REUTERS/Fred Prouser
ATLANTA (Reuters) - Retailer Lowe's Cos (LOW.N: Quote, Profile, Research, Stock Buzz) reported a higher-than-expected quarterly profit on Monday as U.S. consumers spent tax rebate checks on spring projects, but it forecast third-quarter results below Wall Street estimates.
Lowe's stock, which initially rose as much as 4 percent, was barely higher at mid-afternoon as the cautious outlook offset the strong second-quarter performance and market share gains.
"It was a very strong quarter," as Lowe's managed costs well, said Standard & Poor's Equity analyst Michael Souers. But he added, "it's not a strong outlook."
The second-largest home-improvement chain behind Home Depot Inc (HD.N: Quote, Profile, Research, Stock Buzz) also raised its profit forecast for the year slightly.
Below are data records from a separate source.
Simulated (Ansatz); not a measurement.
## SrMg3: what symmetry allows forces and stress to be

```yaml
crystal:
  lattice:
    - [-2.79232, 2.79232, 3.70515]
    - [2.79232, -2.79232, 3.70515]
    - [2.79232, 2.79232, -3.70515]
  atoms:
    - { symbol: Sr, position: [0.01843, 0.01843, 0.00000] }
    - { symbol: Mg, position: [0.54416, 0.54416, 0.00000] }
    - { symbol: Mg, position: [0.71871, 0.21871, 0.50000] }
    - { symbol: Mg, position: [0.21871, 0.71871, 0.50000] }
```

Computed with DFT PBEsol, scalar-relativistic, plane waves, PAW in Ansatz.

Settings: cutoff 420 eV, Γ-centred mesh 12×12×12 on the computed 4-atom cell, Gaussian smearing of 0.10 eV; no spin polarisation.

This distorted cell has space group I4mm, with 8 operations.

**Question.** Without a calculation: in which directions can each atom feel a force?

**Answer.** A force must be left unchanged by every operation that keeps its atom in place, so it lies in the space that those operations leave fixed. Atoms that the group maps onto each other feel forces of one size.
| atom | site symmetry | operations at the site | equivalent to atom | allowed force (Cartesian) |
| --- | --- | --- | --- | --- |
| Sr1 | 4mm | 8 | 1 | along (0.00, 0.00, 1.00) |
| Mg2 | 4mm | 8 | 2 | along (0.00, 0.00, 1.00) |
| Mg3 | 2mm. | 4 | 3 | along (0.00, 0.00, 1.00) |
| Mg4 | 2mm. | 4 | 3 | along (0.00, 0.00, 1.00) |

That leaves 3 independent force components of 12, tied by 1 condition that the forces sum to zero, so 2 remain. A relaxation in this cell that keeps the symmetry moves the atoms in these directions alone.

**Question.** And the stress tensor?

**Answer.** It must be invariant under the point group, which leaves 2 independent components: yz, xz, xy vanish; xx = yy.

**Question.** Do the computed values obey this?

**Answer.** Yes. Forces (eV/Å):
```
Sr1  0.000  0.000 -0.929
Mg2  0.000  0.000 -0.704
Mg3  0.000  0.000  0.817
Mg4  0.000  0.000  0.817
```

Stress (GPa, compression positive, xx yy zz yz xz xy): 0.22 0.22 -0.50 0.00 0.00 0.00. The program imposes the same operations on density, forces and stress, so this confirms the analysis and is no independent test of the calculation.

Walter Todd, a principal and portfolio manager with Greenwood Capital in Greenwood, South Carolina, said that Lowe's full-year outlook could actually indicate a slower second half, given the stronger second-quarter results.
"They effectively lowered the guidance for the second half," Todd said.
Home-improvement retailers have posted weak results as consumers face a slumping U.S. housing market, tighter credit and rising gas and food costs.
The second quarter marked the fourth straight quarterly profit decline for Lowe's, while earnings at Home Depot have fallen for the last seven quarters.
Lowe's earnings fell 8 percent to $938 million, or 64 cents a share, for the quarter ended August 1, from $1.02 billion, or 67 cents a share, a year earlier. Analysts on average forecast earnings of 56 cents a share, according to Reuters Estimates.
Total sales rose 2.4 percent to $14.5 billion, higher than the $14.1 billion analysts expected, as consumers spent their U.S. government tax rebate checks on lawns and gardens.
SALES DROP LESS THAN EXPECTED
Sales at stores open at least a year, an important retail measure, fell 5.3 percent, hurt by weakness in big-ticket projects in areas hardest hit by the housing downturn. Some analysts had expected a same-store sales drop of as much as 9 percent.
"Lowe's bucked the trend of its linkage to housing turnover, as same-store sales recovered nicely at a moment when historical trends suggested they should have been troughing," Goldman Sachs analyst Matthew Fassler said in a research note.
Analysts are expecting Home Depot to report a second-quarter profit of 61 cents a share on Tuesday, compared with 77 cents a year earlier, according to Reuters Estimates. The industry leader has said per-share earnings could fall as much as 24 percent this year.
Lowe's said market share gains from competitive store closures helped its performance. Though Home Depot has closed some underperforming stores this year, Lowe's said much of its share gain came from independent retailers which went out of business.
"The further you get into the economic downturn, the more pressure that puts on less well-capitalized competitors," Lowe's Chairman Robert Niblock told Reuters.
Lowe's, based in Mooresville, North Carolina, said it now expects a full-year profit of $1.48 to $1.56 a share, compared with the $1.45 to $1.55 a share it forecast in May.
For the third quarter, Lowe's expects a profit of 27 cents to 31 cents a share.
Analysts expect a profit of 33 cents a share for the third quarter and $1.50 a share for the year.
Lowe's shares edged up 8 cents to $24.58 on the New York Stock Exchange, after rising as high as $25.47. Home Depot fell 70 cents, or 3.2 percent, to $26.83, also on the NYSE.
Lowe's stock has fallen about 9 percent in the past year, while Home Depot is down 19 percent.